BRYAN BERKOWITZ / SPECIAL TO THE STAR-ADVERTISER
About 400 demonstrators including Hawaiian activist Walter Ritte, pictured blowing a conch shell, gathered to protest the Trans-Pacific Partnership trade agreement Wednesday on Maui.

LAHAINA >> About 400 protesters on a beach in front of a Maui resort blew conch shells on Wednesday to demonstrate against a trade agreement being negotiated by ministers from 12 Pacific Rim nations.

The demonstrators blew into their shells in unison on the sand in front of the Westin Maui resort on Kaanapali Beach, where ministers were meeting this week to discuss the Trans-Pacific Partnership trade pact.

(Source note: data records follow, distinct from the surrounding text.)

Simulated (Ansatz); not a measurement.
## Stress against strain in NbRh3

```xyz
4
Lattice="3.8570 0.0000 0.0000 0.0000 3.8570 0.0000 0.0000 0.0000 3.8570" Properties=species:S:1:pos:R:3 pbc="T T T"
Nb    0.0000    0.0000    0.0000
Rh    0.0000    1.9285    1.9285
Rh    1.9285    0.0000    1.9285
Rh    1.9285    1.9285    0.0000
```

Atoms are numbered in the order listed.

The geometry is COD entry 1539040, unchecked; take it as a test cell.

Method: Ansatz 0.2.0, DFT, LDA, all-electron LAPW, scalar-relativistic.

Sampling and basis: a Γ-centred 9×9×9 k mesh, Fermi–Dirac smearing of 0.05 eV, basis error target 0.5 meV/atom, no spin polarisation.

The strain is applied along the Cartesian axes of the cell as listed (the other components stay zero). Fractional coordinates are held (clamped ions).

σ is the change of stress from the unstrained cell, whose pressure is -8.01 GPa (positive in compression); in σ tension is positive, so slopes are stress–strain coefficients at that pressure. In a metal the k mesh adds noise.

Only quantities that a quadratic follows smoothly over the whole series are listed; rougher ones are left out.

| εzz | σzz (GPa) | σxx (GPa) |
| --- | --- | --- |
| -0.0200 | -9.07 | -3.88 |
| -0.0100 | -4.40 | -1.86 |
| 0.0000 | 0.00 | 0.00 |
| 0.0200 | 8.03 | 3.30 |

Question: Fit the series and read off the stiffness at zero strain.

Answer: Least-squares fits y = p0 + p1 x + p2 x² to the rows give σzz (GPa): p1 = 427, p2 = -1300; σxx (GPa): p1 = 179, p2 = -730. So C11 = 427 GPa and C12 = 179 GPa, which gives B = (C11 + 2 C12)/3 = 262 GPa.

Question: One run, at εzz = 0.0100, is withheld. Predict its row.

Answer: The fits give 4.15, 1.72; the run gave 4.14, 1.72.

Protest organizers say the Trans-Pacific Partnership agreement would benefit a few major corporations while sacrificing protections for public health, the environment, local jobs and indigenous rights.

“It’s pilau, pilau, pilau,” said veteran Hawaii activist Walter Ritte, using the Hawaiian word for “rotten.”

A former agriculture minister from Japan, Masahiko Yamada, shared how he had been fighting the agreement back home for the past five years. He led the crowd in chants of “Stop TPP” and “Gambaro,” or “Let’s do it” in Japanese.

The agreement would lower tariffs and other trade barriers while setting labor and environmental standards for its participants. The Obama administration said the pact would boost U.S. economic growth and help keep high-quality jobs in the country by increasing exports.

The protesters blew conch shells because Native Hawaiians have used the shell’s sound to let people know something important was to occur, said event organizer Trinette Furtado.

“Today is a call to attention, to join together against this attempt to put profits over people,” Furtado said in a statement.

Organizers believe they set a new world record for the number of people blowing conch shells at one time. They documented the event to submit to Guinness World Records.

Marti Townsend, director of the Sierra Club of Hawaii, said the state has some of the strongest environmental laws in the world, but that they would be “gutted” if the agreement is adopted.

“We are calling on elected leaders around the world, all 12 countries, to recognize that the public interest in this situation is higher than the corporate interest,” Townsend said.

The 12 nations negotiating the pact are the United States, Australia, Brunei, Canada, Chile, Japan, Malaysia, Mexico, New Zealand, Peru, Singapore and Vietnam.